Olive harvest at Garden of Gethsemane unites faithful with Christ

Father Benito Choque, Superior, Basilica of the Church of All Nations, Garden of Gethsemane
(Abouna.org/By Judith Sudilovsky/CNS) For Salim Badawi, a Greek Orthodox Palestinian from the West Bank village of Beit Jalla, the opportunity to help a group of Franciscan priests harvest olives in the Garden of Gethsemane on the Mount of Olives, in Jerusalem, offers a sense of hope amid the adversaries his family has faced in their own olive groves.

He said much of the olive grove of his extended family has long been unreachable as it was taken years ago to build an Israeli settlement, now considered a neighborhood of Jerusalem.

An uncle tries every year — unsuccessfully — to reach the land, Badawi said.

“Here I feel hope that maybe one day it will be different, maybe we will one day be allowed to go there and pick our olives,” Badawi told Catholic News Service while reaching into the branches of one of the trees that can be traced to the time of Christ. “The olive trees are still there, but we can’t reach them. I feel something special in this holy place where we are picking the oldest olives in the area, maybe in the whole world.”

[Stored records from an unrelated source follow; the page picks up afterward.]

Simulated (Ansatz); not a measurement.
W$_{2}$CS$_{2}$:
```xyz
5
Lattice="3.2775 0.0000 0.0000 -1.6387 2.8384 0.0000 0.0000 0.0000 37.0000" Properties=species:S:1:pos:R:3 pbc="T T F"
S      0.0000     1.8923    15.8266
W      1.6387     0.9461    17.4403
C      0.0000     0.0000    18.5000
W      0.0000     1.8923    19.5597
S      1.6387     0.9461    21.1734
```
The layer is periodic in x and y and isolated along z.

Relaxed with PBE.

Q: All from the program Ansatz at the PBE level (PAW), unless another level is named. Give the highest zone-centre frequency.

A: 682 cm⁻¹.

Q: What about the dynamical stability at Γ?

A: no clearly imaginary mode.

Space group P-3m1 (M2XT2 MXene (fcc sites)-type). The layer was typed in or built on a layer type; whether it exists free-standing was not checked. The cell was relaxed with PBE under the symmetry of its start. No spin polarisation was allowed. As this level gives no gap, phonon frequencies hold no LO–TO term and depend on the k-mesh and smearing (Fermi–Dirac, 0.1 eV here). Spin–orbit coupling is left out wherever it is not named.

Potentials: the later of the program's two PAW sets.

At the bottom of the tree, Karina Henriquez, a volunteer from Chile, places olives that drop from the branches into a sack. For her, the trees that continue to bear fruit after thousands of years are a symbol of Jesus, who is still giving fruit to all who seek him.
Henriquez does not want to discuss politics, but she knows that Israelis and Palestinians are good people.

“Too bad they can’t solve their problems. We were hopeful with the pope’s visit, but then there was the war,” she said.

Still, Henriquez feels the need to share the pope’s message of speaking to the soul of people about love and peace. “We have to pray so God will place peace and love in the hearts of all people,” she said.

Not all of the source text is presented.